Amerika

Furthest Right

1789

1789

None of the political options offered us in a modern time make much sense, because they are all based on a singular idea: social thinking.

This situation started before 1789, but culminated in 1789, and it was called The Revolution. That expanded into modern liberalism, which also underscores modern conservatism. They are two manifestations of the same idea, enough different that you can cheer for one and not the other and still be within the realm of socially acceptable. However, that’s a sliding frame. The more revolutionary a society gets, the less its conservatives resemble conservatives.

I call social thinking Crowdism because it underlies many philosophies, and I don’t want to jump on the liberal-bashing bandwagon so that conservatives can cheer their own version of the same thinking. It is important nonetheless to state clearly and firmly that liberalism is a political manifestation of social thinking.

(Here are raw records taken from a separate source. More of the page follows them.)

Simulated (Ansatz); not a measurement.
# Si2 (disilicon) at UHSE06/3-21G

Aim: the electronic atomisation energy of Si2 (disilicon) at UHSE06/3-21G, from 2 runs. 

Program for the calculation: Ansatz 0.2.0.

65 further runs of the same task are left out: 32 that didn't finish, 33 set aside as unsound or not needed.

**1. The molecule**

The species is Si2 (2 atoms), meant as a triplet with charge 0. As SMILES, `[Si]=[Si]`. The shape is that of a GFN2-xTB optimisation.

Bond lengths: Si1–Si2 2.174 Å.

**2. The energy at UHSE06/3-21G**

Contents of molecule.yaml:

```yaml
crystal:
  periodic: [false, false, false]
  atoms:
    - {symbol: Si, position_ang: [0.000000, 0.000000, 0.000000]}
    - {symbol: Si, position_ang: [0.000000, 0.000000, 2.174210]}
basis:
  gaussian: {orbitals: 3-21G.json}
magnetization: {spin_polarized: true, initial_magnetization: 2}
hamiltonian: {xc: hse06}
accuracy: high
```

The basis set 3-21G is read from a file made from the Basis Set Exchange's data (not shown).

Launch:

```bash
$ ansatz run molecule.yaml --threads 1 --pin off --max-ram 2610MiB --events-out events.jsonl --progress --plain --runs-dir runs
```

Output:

Social thinking is flattery. It’s what underscores marketing, entertainment and polite social commentary — “little white lies” included. If you want others to like you, you set aside physical reality and start talking in terms of how things ought to be. Social thinking is treating all others like you would a conversation partner or someone you meet at work.

The instant you start using that “ought,” you’re implying that things are bad and they’ve gotten that way because something went wrong. To be polite, however, the only way you can admit something went wrong is to imply that someone else did it unjustly. After all, you want the person to which you’re talking to feel good about himself or herself. So if something is wrong, it’s an injustice.

In social discourse, this is not a bad thing. It’s an exchange of tokens. If a friend of yours encounters a calamity, you don’t necessarily want to blurt out “that’s what happens when you drive drunk through a minefield.” Instead, you offer empathy, compassion, caring. This is a natural and healthy human instinct, but it starts a cycle because others observe it.

Any observable human action can be cloned by others who want to appear to be having the same thought process, but they may have different motivations. After all, every effect has one cause; every cause has many potential effects. They are making an effect into a cause by imitating the effect of sympathy to convey sympathy. The effect they want to achieve is for others to publically see them being sympathetic.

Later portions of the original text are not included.